Why One AutoCAD is smart strategy

OK, so Autodesk may have blown the AutoCAD 2019 rollout, triggering an apology from CEO Andrew Anagnost.

OK, AutoCAD 2019 may have the smallest set of significant advances in the history of AutoCAD releases. If you’re wondering, I give it 1/10. The “there can be only one” hype could easily refer to meaningful improvements to the product per year. This year’s improvement is… drawing compare!

Still, AutoCAD 2019 is a significant release for reasons beyond the content of the core product. An examination of the One AutoCAD strategy reveals a collective corporate mind that’s smarter than it’s being given credit for.
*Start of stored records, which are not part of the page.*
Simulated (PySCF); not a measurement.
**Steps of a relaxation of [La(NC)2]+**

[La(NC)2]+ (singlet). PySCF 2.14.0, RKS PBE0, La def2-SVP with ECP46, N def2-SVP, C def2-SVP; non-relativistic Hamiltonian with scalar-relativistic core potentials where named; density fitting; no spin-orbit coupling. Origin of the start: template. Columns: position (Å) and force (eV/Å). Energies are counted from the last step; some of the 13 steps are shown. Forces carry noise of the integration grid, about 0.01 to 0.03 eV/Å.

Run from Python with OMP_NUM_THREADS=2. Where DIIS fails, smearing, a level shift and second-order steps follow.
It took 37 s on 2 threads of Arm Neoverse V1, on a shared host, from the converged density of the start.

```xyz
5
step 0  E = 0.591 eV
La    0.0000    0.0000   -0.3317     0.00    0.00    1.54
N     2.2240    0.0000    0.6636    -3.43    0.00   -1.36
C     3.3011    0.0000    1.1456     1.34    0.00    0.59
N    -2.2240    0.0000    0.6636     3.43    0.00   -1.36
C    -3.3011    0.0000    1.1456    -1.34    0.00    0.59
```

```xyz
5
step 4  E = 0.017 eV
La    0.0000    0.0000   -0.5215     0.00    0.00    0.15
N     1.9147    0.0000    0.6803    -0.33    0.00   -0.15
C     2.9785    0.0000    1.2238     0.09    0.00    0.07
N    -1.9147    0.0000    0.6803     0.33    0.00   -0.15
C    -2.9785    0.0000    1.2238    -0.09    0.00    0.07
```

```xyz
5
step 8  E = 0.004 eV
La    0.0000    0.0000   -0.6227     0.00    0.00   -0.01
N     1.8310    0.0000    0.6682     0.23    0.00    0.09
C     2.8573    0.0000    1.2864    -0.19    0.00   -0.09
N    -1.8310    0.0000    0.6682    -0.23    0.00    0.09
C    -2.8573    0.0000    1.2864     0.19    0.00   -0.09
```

In case you’ve missed it, the idea behind One AutoCAD is that if you subscribe to AutoCAD, you can now also get a bunch of vertical variants of AutoCAD thrown in, renamed as “Toolsets”. You need to ask for it, and it’s for renters only, no perpetual license owners need apply. Oh, and Civil 3D isn’t part of the deal.

This concept has been received less than enthusiastically among respected independent observers such as Ralph Grabowski and Robert Green. I’m going to go against the trend a little and point out several ways in which this is a smart move for Autodesk.

  • It represents the first time Autodesk has had anything of substance to positively differentiate between maintenance and subscription. Until now, it’s all been negative: give away your perpetual licenses to avoid forthcoming maintenance price increases.
  • It provides some substance to Dr Anagnost’s “give us a year to show the value of subscription” request to customers. OK, it may have taken a lot more than a year, but at least it’s now possible to point to something that customers can gain by subscribing, rather than having the embarrassment of an empty promise hanging around.
  • It acts as an effective distraction from yet another price rise (7% on top of Autodesk’s already sky-high subscription costs). Yes, this new price still applies even if you don’t use the toolsets. Yes, it still applies even if you’re a Mac user who doesn’t have these toolsets available.
  • It will almost certainly be used as justification for future subscription price rises. How can you complain about a few more dollars when you get all those products included in the price?
  • This stuff has already been developed to a point that Autodesk considers mature (web apps excluded), and it isn’t costing Autodesk anything to “give it away”.
  • It means that the glacial or non-existent rate of improvement of AutoCAD and its variants suddenly appears less important. How can you complain that nothing worthwhile has been added to your AutoCAD variant this year when you now have access to hundreds more commands than you used to have? This line has already been tried with me on Twitter.
  • It provides a marketing counter-argument against competitors who sell DWG-based AutoCAD-compatible products that provide above-AutoCAD standards of functionality (e.g. BricsCAD).
  • If an increased number of users start using the vertical variants, there will be increased pressure on those competitors to handle the custom objects created using those variants. This will act as a distraction and reduce the ability of those competitors to out-develop Autodesk at the rate that has been occurring for the past few years.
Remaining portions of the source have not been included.